SPOILER ALERT: Before you read this post, throw a couple of your gods on the fire, and gather your friends around to watch last night’s season premiere of Game of Thrones.

“A comet means one thing, boy: dragons.”

I have never seen a dragon take flight, but I imagine it being a kind of ungainly thing at first. There are those long, delicate wings, and then all that, well, dragon to lift: head and bones and muscle and whatever it happens to have eaten weighing down its belly. I imagine a lot of heaving and straining and choking dust kicked up before the thing finally gets some loft and gains cruising altitude.

That, for me, was the beginning of Game of Thrones season 1. There was so much lifting to do–about half the season–before it established the many storylines and got the wind under it. This year, that’s not the issue. And while Game of Thrones is steadily expanding–just look at the new pit stop on the map flyover in the credits–“The North Remembers” began hustling off steadily and confidently.

One of the show’s biggest challenges is that its world is so big, with dozens of characters scattered across different locations. The season premiere brought that world down to size, just a bit, with a great unifying device: the blood-red comet in the sky, hanging over everyone from capital to provinces to desert to Wall, a reminder that for all the separate subplots, these characters are all part of one larger, still mysterious story.

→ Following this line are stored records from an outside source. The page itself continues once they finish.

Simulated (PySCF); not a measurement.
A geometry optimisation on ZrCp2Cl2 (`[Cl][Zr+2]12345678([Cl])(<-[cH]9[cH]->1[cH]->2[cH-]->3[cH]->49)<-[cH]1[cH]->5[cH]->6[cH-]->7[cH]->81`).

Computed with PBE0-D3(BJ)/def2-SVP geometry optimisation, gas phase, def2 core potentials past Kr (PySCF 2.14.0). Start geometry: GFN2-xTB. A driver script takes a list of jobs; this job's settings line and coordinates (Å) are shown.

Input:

So we’re quickly updated: Dany is wandering the Red Waste with the remnants of her khalasar; Bran is holding down the fort in Winterfell; Arya is on the run; Jon is seeking intelligence about Benjen, the wildlings and the Walkers north of the Wall. (Craster’s creepy, incestuous camp is another reminder that, for all the more powerful women the series is introducing, the lot of everyday women is not so great in Westeros.)

In King’s Landing, meanwhile, Joffrey has grown ever more sadistic in power, waterboarding–wineboarding?–a hapless knight until Sansa contrives to save him, with backup from Tyrion. Tyrion! I’m as delighted to see him as everyone else in the capital appears unhappy, and for the same reason: he is the wild card come in to upset his ruling family members, or save them from the consequences of their own blind brutality.

Just as the Imp has been empowered by Tywin’s decree, making him Hand in his dad’s stead, so too has Peter Dinklage: after Sean Bean’s departure, he now tops the credits. (I hadn’t thought of this when Ned Stark was first offed, but I like the idea that the “star” of the show could potentially change from season to season, or even within seasons, as fortunes change and the action shifts.) Dinklage always had a fine time with the role, but now he positively has swagger.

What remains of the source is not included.